Reading EXIF Data with Python and Pillow

Pretty much any smartphone, tablet or digital camera embeds EXIF data into each photograph it takes, with details of the device itself as well as the individual photo. And just about every piece of software which can display or edit digital images can read and display that data. Or at least attempt to...!

Unfortunately EXIF is not easy to deal with. It would be nice if the data consisted of a string of XML or JSON so that it could be handled using ubiquitous techniques and libraries, but the format itself is rather quirky, made worse by inconsistent implementations by different manufacturers and sometimes different devices from the same manufacturer.

You may have noticed that sometimes even popular mainstream software fails to show sensible interpretations of some EXIF data. Despite that I will have a bash at extracting the EXIF data from images using Python and the Pillow library.

The Project

The Image module of the Pillow library for Python includes a method called _getexif. This gives us a dictionary of EXIF data with the keys being numeric codes and the values being in various formats which are not always human-readable.

To obtain something suitable for display to users we therefore need to do a bit of work on this data:

  • Obtain the names corresponding to field codes. Pillow provides most of these in the dictionary PIL.ExifTags.TAGS

  • Process the data items which are not human readable in some way to make them so

In this project I will write a module with a method called generate_exif_dict. This takes a filename argument and returns a dictionary with textual fieldnames as keys and values which have been processed into some format you might want to let users of your software see.

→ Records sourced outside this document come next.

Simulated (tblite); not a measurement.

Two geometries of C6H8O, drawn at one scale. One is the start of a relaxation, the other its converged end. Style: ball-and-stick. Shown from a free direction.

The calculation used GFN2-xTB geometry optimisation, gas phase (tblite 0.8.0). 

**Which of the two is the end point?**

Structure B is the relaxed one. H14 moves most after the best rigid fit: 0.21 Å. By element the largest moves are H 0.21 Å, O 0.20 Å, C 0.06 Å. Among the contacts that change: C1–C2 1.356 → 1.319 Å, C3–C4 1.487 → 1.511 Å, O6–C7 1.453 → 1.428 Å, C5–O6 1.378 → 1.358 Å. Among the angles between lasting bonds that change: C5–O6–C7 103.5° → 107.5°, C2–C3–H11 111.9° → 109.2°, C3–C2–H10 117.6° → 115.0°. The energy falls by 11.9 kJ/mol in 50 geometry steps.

The solution I have come up with is far from perfect; these are the main imperfections I am aware of:

  • Not all tags in PIL.ExifTags.TAGS may be present in an image's EXIF data (PIL.ExifTags.TAGS has 254 items but the image I'll use for testing only has 48 of these)

  • Not all tags in an image's EXIF data may be in PIL.ExifTags.TAGS (my image has two of these)

  • Some data may be in proprietary formats not published by manufacturers and therefore of no use to anyone else*

  • I have only attempted processing of the more common and useful tags - the more obscure ones have been left as they are

  • The module was developed around Panasonic Lumix images: photos taken on cameras or devices from other manufacturers might give inconsistent results

* My photo has a large amount of what looks like gobbledygook in MakerNote. I initially assumed this was a bug in Pillow but it is actually correct, if not very useful. Linux Mint's Xviewer displays this as "28120 bytes undefined data" and Gimp doesn't even bother showing anything.

Starting to Code

The project consists of the following files which you can download as a zip or clone/download the Github repository if you prefer. You will also need an image, either your own or save the one above.

  • exif.py
  • exifdemo.py

Source Code Links

ZIP File
GitHub

This is exif.py.

exif.py

import datetime
from fractions import Fraction

from PIL import Image
import PIL.ExifTags


def generate_exif_dict(filepath):

    """
    Generate a dictionary of dictionaries.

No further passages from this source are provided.